The New York Stock Exchange rose overnight after a good manufacturing report buoyed investors.
The gains were broad-based. All 10 industry sectors in the S&P 500 finished higher, led by a 2% advance for energy companies after oil prices rose in the wake of the Institute for Supply Management (ISM) factory report.
The ISM said its survey of senior executives in the manufacturing sector saw its Index rise to 54.8% in April, from 53.4% in March. The new-orders index gained to 58.2% in April, from 54.5% in March. The production index was also up 2.7 percentage points, to 61.0%.
“This comes as a big surprise, because activity in the New York, Philadelphia and Chicago regions slowed materially last month,” Katy Lien, director of research and analysis at Global Forex Trading told CNN Money.
“The details of the report showed strength in new orders, production, new export orders, employment, supplier deliveries and customer inventories.”
The S&P500 Index gained 0.57% to 1405.82.
The Dow Jones Industrial Average was also up 0.50% or 65.69 points to 13279.30.
The NASDAQ Index rose 0.13% or 4.08 points to 3050.44.
The Dow touched 13326.17 during trading – the highest reading since December 2007.
Former US Federal Reserve chairman Alan Greenspan said US shares are are likely to rise as corporate earnings increase over time.
“Stocks are very cheap,” Greenspan said overnight at a Bloomberg Washington summit, citing very low price-earnings (PE) ratios.”
“There is no place for earnings to grow except into stock prices.”
Greenspan served as the US central bank’s chairman from 1987 to 2006.
West Texas Intermediate (WTI) oil price rose 1.23% to $US106.16 a barrel overnight.
Gold was down 0.11% to be trading at $US1662.10 an ounce.

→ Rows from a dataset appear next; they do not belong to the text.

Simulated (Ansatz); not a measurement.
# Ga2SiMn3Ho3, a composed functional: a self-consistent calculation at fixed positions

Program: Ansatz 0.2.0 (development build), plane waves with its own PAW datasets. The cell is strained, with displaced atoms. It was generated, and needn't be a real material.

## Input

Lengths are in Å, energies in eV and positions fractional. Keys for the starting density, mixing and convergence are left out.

The Australian dollar was down overnight buying $US1.0336 at 8am.
European sharemarket rise
European sharemarkets rose overnight on the good news in the US and banks led a rally on London’s leading shares index today after taxpayer-backed Lloyds Banking Group’s first quarter trading update cheered investors.
The London FTSE 100 closed up overnight 1.30% to 5812.23.
The European Stoxx50 index was flat, up 0.01% to 2306.69.
Spain’s debt and record unemployment woes continue to make headlines, but optimism about Europe has come from the head of the world’s biggest bond holder.
Pimco CEO Mohamed El-Erian noted there has been some progress made to tackle the European Union’s debt crisis and Spain has not made the same mistakes as Ireland and Greece.
Looking three to five years out, El-Erian sees a stronger Eurozone.-
“The good news is Spain is not Greece in the sense that it doesn’t have the deficit and debt issues of Greece nor does it have a dysfunctional public administration,” El-Erian told CNN Money in Los Angeles overnight.
“The good news is also that Spain hasn’t made the fatal decision that Ireland did, which is to assume the debt of an irresponsible private sector.”
But growing political opposition to budget austerity forced Italy to delay its goal of balancing the budget to 2014. Spain also missed fiscal targets, amid a worsening recession. French President Nicolas Sarkozy may be toppled in a May 6 vote by a socialist challenger who wants to reverse budget tightening measures. France has not balanced its books since the 70s. The Netherlands will hold elections in September after the Government fell over opposition to spending cuts and tax increases.
The Washington-based International Monetary Fund said in an April 17 report growth in Europe will shrink to 0.3% this year.